Northern Lights Should be Visible as Far South as Maryland
Tonight, Friday September 12, 2014 the aurora borealis, or northern lights, might be visible as far south as Maryland in the East, and Nebraska to the west, according to Space.com.
Massive solar flares that occurred earlier this week on the sun just now reaching Earth. The charged particles, known as ions, upon entering the earth atmosphere will excite the cloud of gases surrounding the earth, making them glow. Usually, the aurora borealis, are only visible much closer to the magnetic north pole or close to the southern pole, where they are known as the aurora australis.

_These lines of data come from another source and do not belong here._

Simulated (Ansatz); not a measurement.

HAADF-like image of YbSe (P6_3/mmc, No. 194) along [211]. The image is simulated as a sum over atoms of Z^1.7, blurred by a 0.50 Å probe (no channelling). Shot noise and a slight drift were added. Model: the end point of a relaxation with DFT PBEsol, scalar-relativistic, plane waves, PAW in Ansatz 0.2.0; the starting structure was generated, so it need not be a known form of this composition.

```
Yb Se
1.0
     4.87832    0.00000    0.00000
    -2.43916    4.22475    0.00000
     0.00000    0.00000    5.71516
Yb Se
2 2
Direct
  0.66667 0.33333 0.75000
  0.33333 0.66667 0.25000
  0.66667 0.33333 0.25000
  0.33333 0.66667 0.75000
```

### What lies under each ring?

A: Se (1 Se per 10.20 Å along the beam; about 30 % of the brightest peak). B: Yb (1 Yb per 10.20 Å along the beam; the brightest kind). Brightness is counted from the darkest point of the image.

While the light will be technically visible far south on the eastern seaboard, in order to have a chance to see the lights you will have to move out of the cities with a clear view northwards.
Auroras seen near the magnetic pole may be high overhead, but from farther away, they illuminate the northern horizon as a greenish glow or sometimes a faint red, as if the Sun were rising from an unusual direction. Discrete auroras often display magnetic field lines or curtain-like structures, and can change within seconds or glow unchanging for hours, most often in fluorescent green. The aurora borealis most often occurs near the equinoxes.
- Red: At the highest altitudes, excited atomic oxygen emits at 630.0 nm (red); low concentration of atoms and lower sensitivity of eyes at this wavelength make this color visible only under some circumstances with more intense solar activity. The low amount of oxygen atoms and their very gradually diminishing concentration is responsible for the faint, gradual appearance of the top parts of the “curtains”.
- Green: At lower altitudes the more frequent collisions suppress this mode and the 557.7 nm emission (green) dominates; fairly high concentration of atomic oxygen and higher eye sensitivity in green make green auroras the most common. The excited molecular nitrogen (atomic nitrogen being rare due to high stability of the N2 molecule) plays its role here as well, as it can transfer energy by collision to an oxygen atom, which then radiates it away at the green wavelength. (Red and green can also mix together to pink or yellow hues.) The rapid decrease of concentration of atomic oxygen below about 100 km is responsible for the abrupt-looking end of the bottom parts of the curtains.
- Yellow and pink are a mix of red and green or blue.
- Blue: At yet lower altitudes atomic oxygen is not common anymore, and ionized molecular nitrogen takes over in visible light emission; it radiates at a large number of wavelengths in both red and blue parts of the spectrum, with 428 nm (blue) being dominant. Blue and purple emissions, typically at the bottoms of the “curtains”, show up at the highest levels of solar activity.